My current process to get prints loaded up is to pull the gcode from Cura, load it onto the SD and put it into the printer. Find the print and the card and off we go. Kind of a lot of overhead if I’m constantly making adjustments to the gcode and pulling the SD. The Ender3 also has a micro USB port (not mini….) so I could hook my desktop up right to the printer. But that seemed to messy to me. I can’t shutdown my PC during a print then and it’s more cables on the desk where I already have too many. So I decided to do the next best thing, hook it up to a micro computer.

The cake is a lie, it’s a Raspberry Pi

At work we do secret Santa and not really knowing what I wanted I asked for a Raspberry Pi. The Raspberry Pi is a micro computer that is perfect for fun little DIY tech projects. There is a number of different OS’s you can load them up with. The model I have has Ethernet, HDMI, 4 USB A, and enough CPU and RAM to run a web server. I also have a USB WiFi dongle, so making the Pi wireless was plug’n’play.

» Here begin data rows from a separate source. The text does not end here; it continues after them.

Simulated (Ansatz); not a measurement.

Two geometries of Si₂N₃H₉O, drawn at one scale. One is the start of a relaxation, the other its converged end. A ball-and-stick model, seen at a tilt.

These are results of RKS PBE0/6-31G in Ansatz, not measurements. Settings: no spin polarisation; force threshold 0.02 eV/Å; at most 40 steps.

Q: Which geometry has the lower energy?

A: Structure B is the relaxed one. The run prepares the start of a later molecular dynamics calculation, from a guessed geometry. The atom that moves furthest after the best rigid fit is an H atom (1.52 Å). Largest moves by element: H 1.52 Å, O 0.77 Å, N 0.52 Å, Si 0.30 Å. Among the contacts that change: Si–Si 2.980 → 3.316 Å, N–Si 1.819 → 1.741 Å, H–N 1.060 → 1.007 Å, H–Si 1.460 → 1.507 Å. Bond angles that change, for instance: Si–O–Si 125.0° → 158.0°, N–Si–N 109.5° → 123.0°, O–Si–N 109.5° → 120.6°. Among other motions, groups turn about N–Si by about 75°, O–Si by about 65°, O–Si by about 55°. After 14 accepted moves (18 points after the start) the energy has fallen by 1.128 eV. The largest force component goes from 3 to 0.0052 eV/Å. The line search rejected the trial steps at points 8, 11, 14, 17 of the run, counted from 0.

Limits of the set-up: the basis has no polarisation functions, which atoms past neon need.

So I wanted my Pi to act as the main controller for the printer and I was trying to figure out how to get the two to talk. I came across Octoprint, an open source flavor of debian that runs on Raspberry Pi. It has 10s of 3D printer drivers pre-loaded and lets you monitor and control your printer remotely. Plus its extendable, with open hooks to integrate with 3rd party services aka triggers. It also has a plugin library where you can find additional modules to Octoprint. Exactly everything I was looking for! Instead of dealing with SD cards, now I just upload the gcode via Octoprints dashboard and hit print. Easy peasy!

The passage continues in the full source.